Amtrak’s high-speed Acela train was halfway between Washington and New York when the guy sitting across the aisle noticed I was sorting through a stack of 11 x 14 photos and typing notes on my laptop.
“You a photographer?”
“Yeah.”
“Man, I love taking pictures. Always wanted to be a photographer.”
“Well, if you’re shooting, you’re halfway there.”
“Nah. Not like you guys. Travel to exotic lands, getting paid to do something you love. That’s the life.”
“Don’t you like what you do for a living?”
“Not really. Don’t get me wrong. I make good money and the family has a good life but I’m bored.”
“Then do what you like.”
“It’s not that easy. I’ve got a wife, three kids, one of them ready for college, and a mortgage.”
I stopped typing on my laptop and thought back about 12 years, to a morning when I was the guy across the aisle, on a plane from Washington to Chicago, talking to a photographer just back from an assignment in the Middle East. I was vice president for political programs for the National Association of Realtors, a fatcat Washington lobbyist job with a six-figure salary and lavish expense account. Amy and I vacationed at fancy resorts, ate at the most expensive restaurants and drove fancy German cars.
Yet not that many years earlier, I had been the guy sitting next to me on the plane, a photojournalist who could barely cover his monthly Visa bill, driving a 15-year-old junker and eating at diners and fast-food restaurants. Yet he was talking happily of his next assignment and I was headed for a meeting in Chicago, my blood pressure held in check by pills and my frequent migraines controlled by prescription drugs.
I walked away from that life in 1994, gave my $2,000 Italian designer suits to Goodwill, put the fancy gold watch in a safe deposit box, replaced the German cars with a couple of Jeeps and went back to jeans, a stained and a faded Domke photographer’s jacket. I had to take my cameras out of a dusty closet and clean them off and the eye that controlled the finger that pressed the shutter needed practice. Photography had changed in the time I was away and I had a lot of catching up to do.
Last year, I made less money than I paid in taxes in 1990 but that’s no big deal. Our homes are paid for (as are the cars) and our biggest debt right now is the $71.00 I owe Shell on my gas credit card. Amy and I still eat at the best restaurants because we discovered — too late in life — that the best is seldom the most expensive and we vacation at exotic places like Branson, Missouri, and Camp Jeep in Nelson County, Virginia.
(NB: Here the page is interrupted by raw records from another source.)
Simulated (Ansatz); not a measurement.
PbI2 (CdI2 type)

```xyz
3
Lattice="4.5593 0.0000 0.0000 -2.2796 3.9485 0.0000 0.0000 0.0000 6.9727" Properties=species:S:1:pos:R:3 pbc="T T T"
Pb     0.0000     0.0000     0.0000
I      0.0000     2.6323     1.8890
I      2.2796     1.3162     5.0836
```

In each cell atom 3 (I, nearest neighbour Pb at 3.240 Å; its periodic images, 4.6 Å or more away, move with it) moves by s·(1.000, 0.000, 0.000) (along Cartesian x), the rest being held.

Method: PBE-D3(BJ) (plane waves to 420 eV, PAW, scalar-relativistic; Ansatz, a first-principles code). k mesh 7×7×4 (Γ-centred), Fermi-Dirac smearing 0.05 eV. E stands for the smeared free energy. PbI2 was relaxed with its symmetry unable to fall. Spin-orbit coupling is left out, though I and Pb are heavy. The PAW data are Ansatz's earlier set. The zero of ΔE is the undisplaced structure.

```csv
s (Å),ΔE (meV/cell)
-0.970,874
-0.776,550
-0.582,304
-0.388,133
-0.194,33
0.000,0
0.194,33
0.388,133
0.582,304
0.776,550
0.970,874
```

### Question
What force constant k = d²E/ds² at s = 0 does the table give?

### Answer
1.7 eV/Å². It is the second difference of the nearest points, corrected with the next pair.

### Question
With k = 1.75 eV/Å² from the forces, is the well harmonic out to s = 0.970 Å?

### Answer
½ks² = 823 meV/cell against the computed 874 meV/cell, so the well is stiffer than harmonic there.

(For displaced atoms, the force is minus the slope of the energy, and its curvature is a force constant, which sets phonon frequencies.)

On that train to New York, the guy across the aisle continued to talk about how unhappy he was. I noticed the shake in his hands, the puffiness in his face and the bloodshot eyes. Then I saw the miniture bottle of vokda beside the orange juice on his tray. He downed four before the train reached New York.
“I envy you man,” he said as we got up to leave the train. “I really do.”
I dug a card out of my wallet and gave it to him.
“Call this number. It’s the first step of getting your life back.”
“What is it?”
“Alcoholics Anonymous. They helped me in 1994. Without them, I wouldn’t be back to doing what I love.”